Online Timescale Theory for Concurrent Memory Allocation
- Pengcheng Li, Google
- Time: 2019-04-04 10:15
- Host: Prof. Xiaotie Deng
- Venue: Room 204, Courtyard No.5, Jingyuan
Concurrent memory allocation is increasingly important to parallel performance, but it is challenging because a program has data of many sizes and demand changes dynamically from thread to thread. Modern allocators use highly tuned heuristics but do not provide uniformly good performance when the level of concurrency increases from a few threads to hundreds of threads.
This paper presents a new timescale theory to model the memory demand in real time. Using the new theory, an allocator can adjust its synchronization frequency using a single parameter called allocations per fetch (APF). The paper presents the on-line timescale theory, the design of the tunable APF allocator, and evaluation of its speed and memory efficiency. Compared with four state-of-the-art concurrent allocators, the new allocator improves the throughput of MongoDB by 55%, reduces the tail latency of a Web server by over 60%, and increases the speed of a selection of synthetic benchmarks by up to 24x while using the same amount of memory.

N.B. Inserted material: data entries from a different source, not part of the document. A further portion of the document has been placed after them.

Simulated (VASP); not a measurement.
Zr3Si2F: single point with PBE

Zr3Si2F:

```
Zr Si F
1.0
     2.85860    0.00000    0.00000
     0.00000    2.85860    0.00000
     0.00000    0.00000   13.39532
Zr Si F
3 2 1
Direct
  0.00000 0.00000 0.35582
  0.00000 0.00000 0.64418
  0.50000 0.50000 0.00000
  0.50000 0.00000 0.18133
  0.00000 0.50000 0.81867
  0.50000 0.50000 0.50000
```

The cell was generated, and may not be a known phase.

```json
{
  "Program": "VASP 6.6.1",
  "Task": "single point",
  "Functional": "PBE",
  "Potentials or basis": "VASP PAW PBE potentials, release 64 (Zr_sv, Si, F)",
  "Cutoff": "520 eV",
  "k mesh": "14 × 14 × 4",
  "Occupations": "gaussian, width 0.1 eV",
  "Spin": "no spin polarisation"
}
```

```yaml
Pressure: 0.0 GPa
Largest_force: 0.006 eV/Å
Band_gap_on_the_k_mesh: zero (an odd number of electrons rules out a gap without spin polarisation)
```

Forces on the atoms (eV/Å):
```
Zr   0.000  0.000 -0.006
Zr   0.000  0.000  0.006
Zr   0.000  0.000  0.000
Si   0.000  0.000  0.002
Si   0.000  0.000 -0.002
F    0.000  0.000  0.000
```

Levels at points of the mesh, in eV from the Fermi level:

My name is Pengcheng Li. I joined Google on Dec. 2016, mainly working on program analysis and optimization, google-wide profiling, tcmalloc, etc. Prior to this position, I have been working at the University of Rochester since 2012 fall for my Ph.D. study. My research area focuses on memory management using timescale statistics, cache locality modeling, and program performance optimization. During Ph.D. period, I published 20 papers and patents, including 3 US patents. Before that, I worked at Baidu for almost two years from 2010 to 2012 on load balancer systems. I received my master degree from Institute Computing Technology, Chinese Academy of Science in 2010 and my bachelor degree from University of Science and Technology of China in 2007.